# Mean & Variance and the Right & Left

Both sides of the political spectrum use data to justify their opinions. *In general*, people on the ‘Left’ tend to focus on variance and people on the ‘Right’ tend to focus on mean. Statistical distributions — at the very least — have *both* mean and variance. That is, every statistical distribution has both a mean and a variance (and often other parameters as well).

The Right tends to focus on general macro trends (read: means; e.g., “group X is different than group Y”) and the Left tends to focus on exceptions to the rule (read: variance & outliers; e.g., “this general trend doesn’t hold because of this counterexample”).

Anyone familiar with statistics knows that mean and variance need to *both* be considered when looking at any statistical distribution. Sometimes this can seem paradoxical in practice. Consider some data that shows men and women are different along some axis/dimension (call it dimension D), with statistical significance. Also consider that the two distributions along that axis both have a large variance, resulting in a large overlap between distributions. (See the image at the top.)

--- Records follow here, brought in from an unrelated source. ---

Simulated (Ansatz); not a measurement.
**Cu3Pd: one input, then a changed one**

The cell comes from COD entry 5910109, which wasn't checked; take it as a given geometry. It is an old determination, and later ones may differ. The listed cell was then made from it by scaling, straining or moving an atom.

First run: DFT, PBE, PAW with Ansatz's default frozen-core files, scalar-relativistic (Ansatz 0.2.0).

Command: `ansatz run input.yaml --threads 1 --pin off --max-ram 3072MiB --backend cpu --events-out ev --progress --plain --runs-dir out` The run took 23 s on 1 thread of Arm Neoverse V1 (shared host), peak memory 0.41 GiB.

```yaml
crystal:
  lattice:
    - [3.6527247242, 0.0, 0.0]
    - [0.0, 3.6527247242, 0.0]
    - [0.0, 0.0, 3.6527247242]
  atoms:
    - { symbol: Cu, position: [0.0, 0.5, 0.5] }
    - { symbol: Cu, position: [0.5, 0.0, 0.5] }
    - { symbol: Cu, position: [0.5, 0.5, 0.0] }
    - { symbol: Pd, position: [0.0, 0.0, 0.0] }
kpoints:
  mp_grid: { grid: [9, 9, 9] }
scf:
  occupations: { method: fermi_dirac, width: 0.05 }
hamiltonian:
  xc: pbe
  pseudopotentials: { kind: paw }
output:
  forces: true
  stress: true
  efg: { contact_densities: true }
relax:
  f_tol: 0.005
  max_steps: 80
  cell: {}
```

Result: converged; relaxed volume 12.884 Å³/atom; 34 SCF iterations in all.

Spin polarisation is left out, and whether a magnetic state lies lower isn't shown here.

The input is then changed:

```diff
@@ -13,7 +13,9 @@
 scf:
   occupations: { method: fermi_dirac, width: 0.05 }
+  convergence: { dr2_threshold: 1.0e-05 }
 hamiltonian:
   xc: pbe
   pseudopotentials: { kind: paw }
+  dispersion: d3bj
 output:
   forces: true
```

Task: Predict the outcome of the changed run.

*In practice*, this means that one can reasonably conclude that a group of men and a group of women will — in the *aggregate — *be different along dimension D. However, given a single woman and a single man, one wouldn’t be able to conclude (i.e. with statistical significance) that one of them is higher along dimension D. This very much feels like a paradox. Someone familiar with statistics can usually handle this paradox quite well, but the general public cannot. This results in a lot of painful political debates — blind men touching different parts of an elephant.